Tuesday, September 14, 2004

Meiere blog.

So there I was in the Nebraska state capitol, standing on a work of fine art. It isn’t often you can plant your feet on such exquisite hand-made images, and it’s perfectly acceptable to do so. The capitol owes its artistry to a number of people, including architect Bertram Grosvenor Goodhue; sculptor Lee Lawrie; Hartley B. Alexander, “thematic consultant for inscription and symbolism” (according to capitol.org); and Hildreth Meiere, tile and mosaic designer for both works on the floor and the ceiling.

Many of the capitol’s visuals are impressive, but I was most taken with Meiere’s murals, which she designed at the time of construction in the 1920s. According to capitol.org: “The theme of the Foyer is the ‘Life of Man.’ On the floor are three mosaics which represent the Earth: ‘The Spirit of the Soil,’ ‘The Spirit of Vegetation’ and ‘The Spirit of Animal Life.’

The photos on that web site, unfortunately, do these works no justice. They’re flights of art deco fantasy, capturing landforms and plants and animals and human (spirit?) figures in muted hues of absolute clarity. But that wasn’t my first thought. As I looked down, I thought, Electrolux. Ivory Soap. The murals reminded me of ads in far-back numbers of Time and Life and Look and Collier’s and The Saturday Evening Post, for products long gone; ads rich in deco visuals and expository text, the sort of thing I discovered in the stacks at the Vanderbilt library 50 years after their heyday. I suspect, of course, that fine artists such as Meiere influenced commercial artists more than vice versa, but with Style Moderne, you can’t be sure.
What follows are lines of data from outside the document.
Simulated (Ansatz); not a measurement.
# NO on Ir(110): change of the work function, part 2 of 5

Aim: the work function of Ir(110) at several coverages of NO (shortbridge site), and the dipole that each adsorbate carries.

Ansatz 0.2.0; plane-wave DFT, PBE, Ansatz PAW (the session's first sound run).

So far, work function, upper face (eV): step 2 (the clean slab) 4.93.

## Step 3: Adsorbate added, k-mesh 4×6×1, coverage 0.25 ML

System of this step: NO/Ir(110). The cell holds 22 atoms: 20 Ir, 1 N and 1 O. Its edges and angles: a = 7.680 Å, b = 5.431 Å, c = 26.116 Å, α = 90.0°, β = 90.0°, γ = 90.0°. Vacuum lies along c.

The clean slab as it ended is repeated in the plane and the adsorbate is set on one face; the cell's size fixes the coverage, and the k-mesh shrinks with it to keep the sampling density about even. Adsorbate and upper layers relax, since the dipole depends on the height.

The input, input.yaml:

Put Hildreth Meiere into Google, and you’ll get a fair number of hits, some by sites describing the Nebraska state capitol, others produced by art scholars. I quote from an abstract of a dissertation by one Jean Sharer, "Hildreth Meiere, American Muralist." University of New Mexico, August 2001.

“Hildreth Meiere (1892-1961) was a mural artist of some renown during her lifetime. A large body of her work remains in public view on and in buildings such as the Nebraska state capitol in Lincoln, the St. Louis Cathedral, Rockefeller Center, and St. Bartholomew's Church in Manhattan. Meiere's designs, ranging from traditional historical realism to Art Deco…

“Designing for mosaic, ceramics, metal, stained glass, and frescos, she was commissioned by mainstream architects for projects on buildings associated with the East Coast upper-middle class. … neither avant-garde nor consistently conservative, Meiere's murals, numbering well over a hundred, often represented the middle ground of American modern style in architectural projects, from churches to World's Fairs to public buildings to skyscrapers.”